When the reset lever 56 is in its biased position, a sideways projection on the tab 64 at the distal end 62 fits underneath a lip 66 of the live switch lever 10 (see FIGS. 5 and 8). Approximately half way along the reset lever 56 is a wedge shaped projection 68 (see FIGS. 5 and 7). This is acted on by the distal end 70 of the “on” button 48 which, when depressed, moves the reset lever 56 sideways away from the live switch lever 10, i.e. clear of its lip 66.

Also provided on the live switch lever 10, rotatably attached to the beam 47 at its pivot point, is a steam override lever 55 which acts on the lower bimetallic actuator 41. The other end of the steam override lever 55 engages with a notch 53 on the arm of the “on” button which enables the steam bimetallic actuator 41 to be overridden or reset (see FIG. 6).

There is seen in FIG. 10 a power base unit 100 for a cordless electrical appliance such as is controlled by the system described above. The power base unit 100 comprises an upstanding base electrical connector part 102 fitted through a central recess in a base stand 104. The connector part 102 can be engaged with a corresponding connector part provide on the underside of an appliance at substantially any relative angular orientation, i.e. it is a so-called 360° connector part. A power supply cord 106 passes out from the underside of the base stand 104 and is provided with a mains plug 108 at its distal end. From the cross-sectional view of FIGS. 11 and 12 it can be seen that the power supply cord 106 is terminated at its opposite end by a molding 110 that is shared with the base connector part 102.

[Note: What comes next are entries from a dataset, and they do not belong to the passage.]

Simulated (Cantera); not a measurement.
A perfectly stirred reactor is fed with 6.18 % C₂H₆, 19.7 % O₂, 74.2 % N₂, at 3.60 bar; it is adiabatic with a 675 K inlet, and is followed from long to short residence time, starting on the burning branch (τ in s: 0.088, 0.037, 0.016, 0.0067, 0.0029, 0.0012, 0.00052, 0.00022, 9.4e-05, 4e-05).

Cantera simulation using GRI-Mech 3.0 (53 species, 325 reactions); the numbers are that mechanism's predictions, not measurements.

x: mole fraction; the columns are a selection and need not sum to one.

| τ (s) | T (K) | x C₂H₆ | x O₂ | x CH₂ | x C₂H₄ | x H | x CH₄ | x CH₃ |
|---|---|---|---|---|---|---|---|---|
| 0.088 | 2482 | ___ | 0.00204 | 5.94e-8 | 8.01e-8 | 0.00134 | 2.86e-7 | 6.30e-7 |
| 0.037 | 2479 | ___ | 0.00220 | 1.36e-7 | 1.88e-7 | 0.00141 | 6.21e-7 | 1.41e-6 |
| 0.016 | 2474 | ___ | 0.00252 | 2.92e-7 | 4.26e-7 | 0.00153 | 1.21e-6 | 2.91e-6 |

The components making up the base connector part 102 will be described with reference to FIGS. 11 to 13. The main part of the base connector 102 is provided by the molding 110 that is integrated with the power cord 106. Inside this molding 110 there is housed a centrally arranged contact 112 for the live pin of the appliance connector part, a concentrically arranged contact 114 for the neutral ring, and projecting from the side of the molding 110 there is an earth tab 116 which is sprung so as to be resiliently biased against the earth ring of the appliance connector part when the appliance is placed down on the base stand 104. The earth tab 116 comprises a leaf spring connected directly to the earth lead 118 of the power cord 106. Unlike a conventional three pole cordless connector, it can be seen that the live and neutral contacts 112, 114 are also connected directly to the corresponding leads 120, 122 of the power cord 106. No intervening leaf springs or blade-type e.g. “Faston” tab connectors are provided. The connection between each contact 112, 114, 116 and the corresponding lead 118, 120, 122 of the power cord 106 is protected inside the molding 110 from the ingress of water or foreign bodies.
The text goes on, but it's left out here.